We design our test systems and they aren't cheap. I think we have easily over $200K may $300K in test systems. I don't know where you will find that in a lab outside of a university like MSOE but then they have our controllers.



You guys are just screwing around.

 

[drbitboy]

You guys aren't even sure about how to scale the system.

You are completely wrong and blowing smoke; check your valve cover gasket or you may start a fire (I did that. Once ).

I scaled your gains by eye to @GIT's system weeks ago; @MaxK used the trend data and got similar values to mine; the results are what convinced us summat is wrong with the device and I stopped pursuing your easy problem to actually help OP instead of kvetching from the sidelines offering nought.

I have been scaling numbers since you and I were both in short pants. I will put up my ability to multiply by unity up against anybody and everybody and I'll bet I'll be in the top 2-3% if not better (so Dunning-Krueger says I'm actually either around bottom 30% or top 0.001% ); I may not beat you at it but it will be close.

You picked the wrong !@#$ topic to ^&*+ someone off about.

 

[drbitboy]

You guys blah blah blah

1) Darn right. Do you think that is not obvious? Do you have a problem with that? It's the chase that is interesting.

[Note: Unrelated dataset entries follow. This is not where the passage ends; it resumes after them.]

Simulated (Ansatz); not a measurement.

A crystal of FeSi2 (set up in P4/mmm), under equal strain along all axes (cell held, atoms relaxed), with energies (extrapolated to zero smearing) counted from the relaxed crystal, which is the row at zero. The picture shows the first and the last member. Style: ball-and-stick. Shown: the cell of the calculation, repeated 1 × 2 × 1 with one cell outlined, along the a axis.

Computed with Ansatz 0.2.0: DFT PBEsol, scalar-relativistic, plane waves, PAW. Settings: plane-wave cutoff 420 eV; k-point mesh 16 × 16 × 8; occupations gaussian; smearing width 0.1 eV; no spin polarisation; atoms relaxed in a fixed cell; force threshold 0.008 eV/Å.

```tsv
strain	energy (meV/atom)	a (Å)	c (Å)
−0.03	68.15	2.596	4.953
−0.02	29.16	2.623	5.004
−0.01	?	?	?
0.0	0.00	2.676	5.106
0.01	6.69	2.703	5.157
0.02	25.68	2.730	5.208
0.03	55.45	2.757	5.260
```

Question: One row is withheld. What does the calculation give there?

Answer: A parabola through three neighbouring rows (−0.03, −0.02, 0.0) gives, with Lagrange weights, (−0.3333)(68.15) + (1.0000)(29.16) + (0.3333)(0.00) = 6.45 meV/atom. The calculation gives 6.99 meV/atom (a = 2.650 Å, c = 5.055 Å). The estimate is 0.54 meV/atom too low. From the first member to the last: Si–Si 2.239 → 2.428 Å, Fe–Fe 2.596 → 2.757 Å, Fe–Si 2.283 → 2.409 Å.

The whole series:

1.1) For @GIT this is but a side hustle that may or may not pan out, but either way he has a business to run. Part of why it takes so long is that, while in an ideal world he would be the one posting the most with data and answering question, instead he is too busy running the business. So the rest of us ne'er-do-wells spend the spare time between theorizing, posting questions, debating and pontificating (you are the best at that last one, btw, but I suspect I'm a close second). If you can't stand the heat get the heck out of the kitchen.

2) Nothing you said is anything that I and many others here have not been thinking about for weeks as well. I doubt I thought about it before you, but I neither did we need you to bring it down the mountain on those three ... (whoops!) ... two, two tablets.

2.1) You, as well as the rest of us, failed to ask the key question that has been holding us up and that would have cracked this a month ago: how was @GIT's PID scheduled? That should have been asked in Post #2. Have a little contrition; it's good for the soul.

3) I don't need experience; this is Physics 101 and I did that nearly five decades ago. I looked up the formula for angular inertia of a shell, but I also derived it.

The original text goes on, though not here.